Article from In The Pipe ()
April 13, 2006
Increased Ethanol Use Creates Challenges

This spring, demand for ethanol for blending in gasoline is likely to increase, creating challenges for pipeline companies and possibly spurring increases in consumer gasoline prices.  An increase in ethanol demand is expected because of pressure to reduce use of MTBE in gasoline, the U.S. Energy Information Administration (EIA) recently reported.

Detection of MTBE in water supplies has led to state MTBE bans and decisions by petroleum companies to use less MTBE.  As less MTBE is used, companies in many cases are seeking ethanol as a substitute, especially in the East and Northeast but also near Houston and Dallas-Fort Worth, where MTBE has been used extensively in cleaner-burning reformulated gasoline required there.  (In California and the Midwest, where reformulated gasoline is also required, the transition to ethanol has already occurred.)

But a smooth transition may be difficult, EIA has concluded.  New ethanol production capacity may not be on line soon enough to meet the increase in demand.  Also, transporting ethanol to East Coast and Texas terminals, storing it, and blending it in gasoline raise significant additional difficulties that could impact supplies.

The prospect of more ethanol in more markets across the country has raised the issue of transporting ethanol by pipeline, which is rarely done in the United States.  When it occurs, it involves generally small pipelines with few shippers and a limited slate of products. 

In the near term, it is likely that most of the projected increase in shipments of ethanol to terminals will be handled by tanker truck and rail tank car as opposed to pipelines.  Except for a few proprietary pipelines, the refined product pipeline operators do not ship ethanol in their systems. 

Wider use of pipelines to transport ethanol is problematic for several reasons.  It means addressing ethanol’s water affinity problem (ethanol is water soluble meaning it absorbs water). Because water accumulation in pipelines is a normal occurrence (in most cases water enters the system through terminal and refinery tank roofs or can be dissolved in fuels during refinery processes), introducing ethanol into a pipeline risks rendering it unusable as a transportation fuel.

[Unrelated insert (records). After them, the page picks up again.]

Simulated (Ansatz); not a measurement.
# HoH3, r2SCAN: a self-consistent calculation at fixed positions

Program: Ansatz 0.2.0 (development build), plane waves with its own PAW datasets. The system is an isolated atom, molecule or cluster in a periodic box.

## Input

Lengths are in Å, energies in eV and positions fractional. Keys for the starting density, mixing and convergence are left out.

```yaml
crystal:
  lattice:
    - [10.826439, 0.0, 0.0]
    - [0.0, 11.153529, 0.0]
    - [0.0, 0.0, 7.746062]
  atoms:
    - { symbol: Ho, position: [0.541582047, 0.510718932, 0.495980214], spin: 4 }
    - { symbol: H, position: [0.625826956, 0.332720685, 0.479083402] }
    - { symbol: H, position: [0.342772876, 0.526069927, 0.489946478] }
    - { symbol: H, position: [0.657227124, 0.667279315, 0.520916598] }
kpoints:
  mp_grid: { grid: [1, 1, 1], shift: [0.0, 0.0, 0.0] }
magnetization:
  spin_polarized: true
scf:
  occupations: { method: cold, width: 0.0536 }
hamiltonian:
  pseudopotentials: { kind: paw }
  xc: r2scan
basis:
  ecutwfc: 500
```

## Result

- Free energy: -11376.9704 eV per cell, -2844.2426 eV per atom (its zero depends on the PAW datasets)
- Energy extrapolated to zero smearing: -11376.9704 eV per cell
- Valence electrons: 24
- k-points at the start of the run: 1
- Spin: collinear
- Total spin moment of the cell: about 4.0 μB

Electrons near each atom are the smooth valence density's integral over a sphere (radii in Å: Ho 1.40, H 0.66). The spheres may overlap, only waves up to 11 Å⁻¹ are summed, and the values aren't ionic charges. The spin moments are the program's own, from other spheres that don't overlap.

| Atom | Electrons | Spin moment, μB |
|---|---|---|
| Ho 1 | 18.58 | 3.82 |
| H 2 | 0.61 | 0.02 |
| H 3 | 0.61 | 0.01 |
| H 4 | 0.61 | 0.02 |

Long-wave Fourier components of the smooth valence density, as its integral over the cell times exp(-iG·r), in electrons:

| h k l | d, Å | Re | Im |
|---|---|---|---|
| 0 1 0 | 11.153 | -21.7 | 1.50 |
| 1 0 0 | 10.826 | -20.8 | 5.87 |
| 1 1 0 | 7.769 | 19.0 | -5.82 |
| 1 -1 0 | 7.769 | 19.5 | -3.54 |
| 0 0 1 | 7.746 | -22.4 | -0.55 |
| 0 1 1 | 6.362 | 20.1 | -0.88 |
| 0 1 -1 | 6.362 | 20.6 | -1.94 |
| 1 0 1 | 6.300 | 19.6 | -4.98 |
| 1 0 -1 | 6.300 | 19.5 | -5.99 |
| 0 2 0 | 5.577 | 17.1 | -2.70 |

The second challenge to transporting ethanol by pipeline is the need to address corrosion issues.  Ethanol-related corrosion problems can result from how ethanol behaves in the pipe.  There is some evidence that ethanol in high concentrations can lead to various forms of corrosion including internal stress corrosion cracking, which is very hard to detect.  This damage may be accelerated at weld joints or “hard spots” where the steel metallurgy has been altered.

While it may be technically possible to address issues relating to transporting ethanol via pipeline, significant investments in new and modified facilities and operational practices would be necessary.

While oil pipeline operators search for ways to address the challenges of transporting ethanol blended products, they will continue to provide the most efficient, reliable and safest means of transporting fuel for your daily life.